The Polish President and First Lady have sent their good wishes to Polish children at the start of the school year yesterday. Around 4.6 million students were heading back to school after the summer break.
Starting the new 2022/2023 academic year were children in some 20,000 schools nationwide, among them thousands of Ukrainian children who have fled the war in their country. In a special message for the first day of classes, President Andrzej Duda and First Lady Agata Kornhauser-Duda said the new school year was bringing new opportunities as well as challenges for students, teachers and parents amid the war in neighbouring Ukraine.
Source – Reuters
Dignitaries, including the Polish President, gathered at the Westerplatte monument in Gdańsk yesterday to mark the 83rd anniversary of the start of World War II.
Westerplatte was the site of a legendary battle as Polish forces fought their Nazi German invaders in what is regarded as the first battle of World War II. Meanwhile, Prime Minister Mateusz Morawiecki visited the central city of Wieluń, which was battered by Nazi German bombers on September 1, 1939. Morawiecki said that more than 5 million Poles were killed in the carnage of World War II.
Source – Ukrainian News
The head of Poland’s conservative party, Jarosław Kaczyński has said that Germany owes Poland EUR 1.3 trillion in damages inflicted on the country by Nazi Germany in World War II.

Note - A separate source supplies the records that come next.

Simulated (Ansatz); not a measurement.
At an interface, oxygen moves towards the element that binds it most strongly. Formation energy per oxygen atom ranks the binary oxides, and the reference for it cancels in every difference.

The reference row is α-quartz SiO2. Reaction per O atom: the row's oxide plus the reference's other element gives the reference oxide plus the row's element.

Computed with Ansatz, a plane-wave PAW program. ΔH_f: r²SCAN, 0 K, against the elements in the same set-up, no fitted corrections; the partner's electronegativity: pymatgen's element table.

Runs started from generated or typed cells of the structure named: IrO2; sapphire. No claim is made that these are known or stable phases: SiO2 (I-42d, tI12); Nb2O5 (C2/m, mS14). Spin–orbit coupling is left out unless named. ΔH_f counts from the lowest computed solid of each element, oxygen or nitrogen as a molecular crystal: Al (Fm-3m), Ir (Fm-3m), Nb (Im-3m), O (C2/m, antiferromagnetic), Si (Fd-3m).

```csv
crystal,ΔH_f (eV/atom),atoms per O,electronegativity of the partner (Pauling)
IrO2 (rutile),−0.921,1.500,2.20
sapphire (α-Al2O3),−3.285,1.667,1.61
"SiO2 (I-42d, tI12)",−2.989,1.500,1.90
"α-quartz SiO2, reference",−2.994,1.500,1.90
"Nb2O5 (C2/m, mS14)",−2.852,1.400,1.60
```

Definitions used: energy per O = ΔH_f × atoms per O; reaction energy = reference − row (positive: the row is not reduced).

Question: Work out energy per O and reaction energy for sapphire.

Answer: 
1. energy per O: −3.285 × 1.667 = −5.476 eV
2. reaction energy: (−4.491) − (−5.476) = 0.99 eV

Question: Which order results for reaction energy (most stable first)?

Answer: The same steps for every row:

A new report stating the figure was unveiled at a ceremony in Warsaw exactly 83 years after Nazi Germany invaded Poland to start the war. Kaczyński told the gathering at Warsaw’s Royal Castle that „a decision has been made to demand reparations” from Germany. He said: „It’s about securing compensation, maybe through a long and arduous process, for everything that Germany, the German state, the German nation, did to Poland between 1939 and 1945.”
Source – Polskie Radio
Victims of murders and executions carried out by Nazi Germany in Pomerania were commemorated in interfaith prayer at the Cemetery of Victims of Hitler’s Terror in Gdańsk Zaspa.
From September 1939 to March 1945, the cemetery was a place of burial for the victims of the Nazi regime. During this period, about 17,000 prisoners and victims of murders and executions were buried in Zaspa, as the first prisoners from the Nowy Port camp, and later mainly prisoners from the German Nazi concentration camp Stutthof, some 35 kilometres from Gdańsk.
Source – Radio Gdańsk
Weather
Today will be a cloudy day with sunny intervals in a gentle breeze and temperatures of 17 degrees centigrade (63 degrees Fahrenheit) during the day and 9 degrees overnight. Tomorrow will continue cloudy with sunny intervals in a light breeze with temperatures of 17 degrees again during the day and 9 degrees overnight.